Maidenhair by Mikhail Shishkin
Marian Schwartz, tr. Rochester, New York. Open Letter. 2012. ISBN 9781934824368
Mikhail Shishkin has been publishing in Russia to acclaim and accolades for almost twenty years. His work is allusive, dense, and strikingly beautiful. He’s a challenge for any translator and a pleasure for the Russian reader. And now, Marian Schwartz’s translation of his novel Venerin volos (2006) finally brings the full complexity of Shishkin’s work to the English-speaking world.
Schwartz’s translation faithfully conveys the structure and intricacies of Shishkin’s novel, providing no more hints or signposts for the English-
language reader than the author allows his native readership. The novel is built from a web of textual sources assembled so seamlessly that the subtlety of connections can, at times, flummox even the conscientious reader. Maidenhair does not explicitly differentiate descriptions of the “real” world from secondhand stories. A detail from the protagonist’s life might appear alongside a line from a book he’s reading, suggesting that each has equal claim to the representation of some kind of reality.

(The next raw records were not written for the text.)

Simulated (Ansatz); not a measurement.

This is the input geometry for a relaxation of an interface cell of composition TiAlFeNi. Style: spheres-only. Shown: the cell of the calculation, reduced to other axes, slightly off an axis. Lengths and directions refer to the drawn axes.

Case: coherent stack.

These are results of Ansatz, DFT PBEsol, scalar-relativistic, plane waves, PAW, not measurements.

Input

The novel’s protagonist works as an interpreter in the Swiss migration service, where he translates hearings for political asylum seekers. Transcripts of these hearings make their way into the text, alternating with other stories, including the interpreter’s own. In letters to his son, he retraces the dissolution of his marriage to the boy’s mother, which takes them to Rome, where the interpreter searches for the origin of their love and for the elusive origin of the West’s cultural heritage. However, even in Rome, originals are hard to come by. Everything is a copy of something that came before it; everything is a reflection of the stories surrounding it. (This section was translated by Jamie Gambrell and published as “We Can’t Go On Living This Way” in the November 2009 issue of WLT.)
The interpreter’s account is compelling in its own right, but the real drama of Maidenhair comes in the spaces between the novel’s different stories. Aside from the transcripts and the interpreter’s reminiscences, Shishkin includes reimagined ancient Greek histories—which the interpreter reads on his breaks—and the memoirs of a Soviet-era singer whose biography the interpreter is commissioned to write. In each story, Shishkin brilliantly reproduces a distinctive style, placing each story in a recognizable time and place. But once the stories enter Maidenhair, they start to bleed into one other. Images and motifs from the singer’s story appear in the asylum hearings, and refugees from a former Soviet republic run into an ancient Greek army. Themes, images, and even characters echo between discrete storylines in a way that transcends the usual rules of geography and time.
In interviews, Shishkin has said that his novel takes place “everywhere and always.” This speaks to the universality of Shishkin’s themes, but more than that, it suggests that time and place are not the organizing principles of his work. Rather, they are the constraints his novel works to overcome, and other connections—thematic, visual, auditory—are the fibers that bring these disparate stories together into one novel.
This array of connections forms a complex puzzle that can at times be dizzyingly intricate and even baffling. But disentangling Shishkin’s structure is one of the principal pleasures of reading Maidenhair. It is not only aesthetically satisfying but also reveals Shishkin’s unique worldview, which manages to engage Russia’s literary heritage while at the same time creating something new and altogether original.